7 Things to Know Before Watching 'Harry & Meghan: Escaping the Palace' on Lifetime
Prince Harry and Meghan Markle take on "The Firm" in the third Lifetime movie about the royal couple.
Dust off those fascinator hats and prepare to spend the weekend with the Duke and Duchess of Sussex. Lifetime’s latest dive into the world of Prince Harry and Meghan Markle comes after the flush of new love and the wedding bells have quieted. The third addition to the channel’s dramatized version of events in the Harry and Meghan saga premieres Monday, September 6.
Harry & Meghan: Escaping the Palace follows the tumultuous time after their son Archie’s birth and through the couples’ retreat from the royal family (which the British press dubbed “Megxit”). The roster of issues confronted by the former actress and spare to England’s throne are a doozy: suicidal ideation, bullying, racism, miscarriage, a rabid press and stifling family and societal pressure.
https://www.youtube.com/embed/YCWVDn2Xku8
You can revisit happier times in the lives of this infamous couple with Harry & Meghan: A Royal Romance and Harry & Meghan: Becoming Royal, both available on demand through Lifetime for Blue and Orange subscribers.

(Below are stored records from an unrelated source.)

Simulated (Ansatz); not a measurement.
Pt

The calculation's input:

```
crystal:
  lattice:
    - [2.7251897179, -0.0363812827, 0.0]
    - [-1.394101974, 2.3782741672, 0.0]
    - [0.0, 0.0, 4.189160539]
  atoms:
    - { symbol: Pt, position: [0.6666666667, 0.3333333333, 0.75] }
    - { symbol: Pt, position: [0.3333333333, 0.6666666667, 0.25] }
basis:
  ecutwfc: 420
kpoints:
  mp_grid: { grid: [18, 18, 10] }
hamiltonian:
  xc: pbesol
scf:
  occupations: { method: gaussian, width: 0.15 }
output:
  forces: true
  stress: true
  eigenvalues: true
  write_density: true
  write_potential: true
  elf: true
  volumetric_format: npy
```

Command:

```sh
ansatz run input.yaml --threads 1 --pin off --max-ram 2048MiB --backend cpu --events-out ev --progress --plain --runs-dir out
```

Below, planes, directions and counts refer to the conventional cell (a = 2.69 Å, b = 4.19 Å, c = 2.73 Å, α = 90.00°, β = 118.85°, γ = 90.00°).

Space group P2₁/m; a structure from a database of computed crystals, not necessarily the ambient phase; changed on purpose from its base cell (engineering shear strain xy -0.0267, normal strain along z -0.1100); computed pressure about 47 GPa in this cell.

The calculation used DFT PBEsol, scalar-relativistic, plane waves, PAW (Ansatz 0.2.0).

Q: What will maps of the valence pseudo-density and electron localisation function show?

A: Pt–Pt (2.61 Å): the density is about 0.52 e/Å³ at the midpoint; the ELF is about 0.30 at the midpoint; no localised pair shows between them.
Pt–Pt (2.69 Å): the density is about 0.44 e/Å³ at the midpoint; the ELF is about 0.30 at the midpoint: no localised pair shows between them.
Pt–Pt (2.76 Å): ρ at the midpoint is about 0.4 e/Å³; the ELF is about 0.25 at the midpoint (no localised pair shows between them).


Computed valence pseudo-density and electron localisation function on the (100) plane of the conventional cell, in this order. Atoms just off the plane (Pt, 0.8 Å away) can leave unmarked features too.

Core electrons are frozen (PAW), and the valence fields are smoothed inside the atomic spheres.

Here are seven things to know before digging into this juicy royal drama:
The Meghan impersonation is on point!
Lifetime enlisted two new actors to portray the famous couple for this third installment and despite the best efforts of Jordan Dean (The Punisher) to embody Harry’s goofball charm, Sydney Morton (She’s Gotta Have It) hits a homerun with her portrayal of Meghan. This is some Daniel Day-Lewis-level mimicry, and while the performance is nowhere close to being Oscar-worthy, everything from the cadence of her voice to her unnatural stillness encapsulates the former Suits star. The uncanny valley-ness of the other actors trying to fit these very familiar faces only highlights the disparity (it took half the movie’s running time for me to figure out the grumpy old man often sitting in the same room as William was Prince Charles and not a stuffy secretary).
Kate the Peacemaker
This is all Harry and Meghan’s show, but the Duchess of Cambridge skates through it with her allure intact. Far from being completely sinless, Kate (Laura Mitchell) manages to keep tempers from flaring on both sides and supports compromise when she’s allowed to have an opinion. The bombshell reveal in Harry and Meghan’s sitdown with Oprah Winfrey that it was actually Kate who made Meghan cry and not the other way around as reported in the press doesn’t get a second airing here. In one of the fictionalized conversations between the pair, Kate gets in a few digs over Meghan’s role in editing an issue of Vogue and expresses a similar desire to modernize the institution, but relents with an exasperated “the Palace always wins.” Can’t Meghan understand that change takes centuries?
William the wicked
Remember that one picture of Prince William flashing a shy smile that everyone had hanging up in their locker in 1998? So cute! So innocent! Unlike the future king of England we see circa 2020 where the now-husband and father (played by Jordan Whalen) comes off as a spoiled, petty brat. Duty and all that he was born to uphold and protect drives him (of course!), but in this telling he never stands up to the stand-in villain (an uptight, bitter personal secretary) constantly disparaging Meghan. She accuses her of playing the victim card and offers up this nasty gem after Meghan writes about her miscarraige in The New York Times: “Why does she have to go out flapping her feelings every time she gets a bit wobbly?” And when she just throws up her hands and says “The Firm” will just “cancel culture” them, fictional William replies, “You can’t exactly cancel the most woke bloke and his feminist bride.” Let the cringe-fest commence!
Princess Diana symbolism
Harry doesn’t want to repeat the abusive cycles his mother had to endure from the royal family or the press. He’s terrified of it actually. It haunts him. He will protect his wife and their budding family at all costs. At least we get an actual Diana to portray the parallels instead of her spirit showing up in various encounters with a lion.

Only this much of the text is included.